The learning rate is one of the most important hyperparameters in deep learning, and how to control it is an active area within both AutoML and deep learning research. Approaches for learning rate control span from classic optimization to online scheduling based on gradient statistics. This paper compares paradigms to assess the current state of learning rate control. We find that methods from multi-fidelity hyperparameter optimization, fixed-hyperparameter schedules, and hyperparameter-free learning often perform very well on selected deep learning tasks but are not reliable across settings. This highlights the need for algorithm selection methods in learning rate control, which have been neglected so far by both the AutoML and deep learning communities. We also observe a trend of hyperparameter optimization approaches becoming less effective as models and tasks grow in complexity, even when combined with multi-fidelity approaches for more expensive model trainings. A focus on more relevant test tasks and new promising directions like finetunable methods and meta-learning will enable the AutoML community to significantly strengthen its impact on this crucial factor in deep learning.
We recommend installing the dependencies in a conda environemnt.
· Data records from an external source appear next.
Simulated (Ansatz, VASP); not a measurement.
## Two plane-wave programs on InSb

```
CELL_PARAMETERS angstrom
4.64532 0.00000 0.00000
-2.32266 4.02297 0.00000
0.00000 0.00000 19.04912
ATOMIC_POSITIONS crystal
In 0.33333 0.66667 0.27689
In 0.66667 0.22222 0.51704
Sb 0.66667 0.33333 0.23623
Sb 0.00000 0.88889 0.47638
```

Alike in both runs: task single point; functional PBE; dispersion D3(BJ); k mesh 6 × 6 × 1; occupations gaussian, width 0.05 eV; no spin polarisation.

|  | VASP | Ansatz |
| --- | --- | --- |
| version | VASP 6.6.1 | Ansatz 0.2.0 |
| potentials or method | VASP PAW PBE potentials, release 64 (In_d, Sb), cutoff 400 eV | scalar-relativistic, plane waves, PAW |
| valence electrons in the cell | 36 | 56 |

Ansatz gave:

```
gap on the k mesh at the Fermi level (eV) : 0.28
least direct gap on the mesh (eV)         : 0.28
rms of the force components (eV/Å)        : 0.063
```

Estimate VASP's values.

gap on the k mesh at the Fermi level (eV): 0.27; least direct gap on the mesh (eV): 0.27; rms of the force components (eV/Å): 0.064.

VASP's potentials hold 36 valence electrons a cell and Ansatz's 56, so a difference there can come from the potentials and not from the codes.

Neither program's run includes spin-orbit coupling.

conda create -n lrcontrol python=3.10
conda activate lrcontrol
The logistic regression and computer vision experiments require the following packages:
pip install dacbench torch torchvision hydra-core timm download smac ioh rliable
To make DACBench compatible with additional datasets, you need to copy the folders envs and instance_sets into your dacbench installation folder. The path will look something like this "/.conda/envs/lrcontrol/lib/python3.10/site-packages/dacbench/".
The smallest example we provide is running Adam on the LIBSVM dataset iris:
cd ba_parameter_free_dac
python cli.py --config-name=adamfixed_libsvm dacbench_sgd_config.dataset_name=iris seed=1,2,3 -m
All experiments described in this paper have a corresponding config file. These can be found here. The runs are executed either via cli.py (for computer vision and logistic regression) or roberta_experiment.py (for nlp).E.g. to execute D-Adaptation on CIFAR-10 for seeds 1,2 and 3, run the following:
python cli.py --config-name=dadaptation_cifar10 seed=1,2,3 -m
The natural language processing experiments can be started like this:
python roberta_experiment.py --config-name=dadaptation_bookwiki_roberta seed=1 -m
Depending on whether you are running the job locally or on a SLURM cluster or if you want to use GPUs, you might need to choose cluster/local or cluster/cpu in base.yaml and adjust wall times and resource allocations to fit your environment.